DORY'S DIARY: Rules still matter, don't they?
The sun was shining when we left home, but as I drove to town I could see the shelf of blackening clouds sliding into the valley and into my attitude because Daphne had decided to go along with me. She was wearing her little black tam that always reminded me of a dark cloud just like the one in the sky. She always wore it when she had her chin stuck out looking for trouble. A little breeze chased the remaining dead snow-free fallen leaves around the streets, the sidewalks, the lawns, making me feel a bit more uneasy. It wasn’t a proper winter.
Yes, we went to town that day, but she found a world that I no longer wanted to recognize.
The weather was growing quite dreary as we entered a store to shop, and I guess we may have taken it with us. Wending our way through the crowded aisles with racks of every size look-alike clothing, I found the department where I hoped to find something in my age bracket that I could wear.

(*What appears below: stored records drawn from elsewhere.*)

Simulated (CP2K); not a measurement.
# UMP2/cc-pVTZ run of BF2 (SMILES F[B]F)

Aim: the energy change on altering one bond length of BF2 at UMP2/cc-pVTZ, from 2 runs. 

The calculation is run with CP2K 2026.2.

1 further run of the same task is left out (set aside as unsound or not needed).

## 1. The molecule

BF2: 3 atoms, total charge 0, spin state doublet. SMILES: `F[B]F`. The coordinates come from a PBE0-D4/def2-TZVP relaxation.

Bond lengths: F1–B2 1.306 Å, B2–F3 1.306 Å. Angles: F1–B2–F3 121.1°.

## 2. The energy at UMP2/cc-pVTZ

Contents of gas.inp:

It was rather crowded with other ladies bent on the same errand, but one voice stood out among the others who were quietly discussing the pros and cons of that which they searched.
The one woman spoke very loudly above the others, making me think that her companion must be rather hard of hearing, but I could hear no response. Daphne, with a scowl on her face, stood with her arms folded in front of her and stared at the woman. It had no effect.
The lady had her cell phone held snugly to her ear as she would at home, quite comfortable as she shared her life with all of us around. As she talked, she thumbed her way through the clothing hanging there and described her findings with her distant companion and the rest of us.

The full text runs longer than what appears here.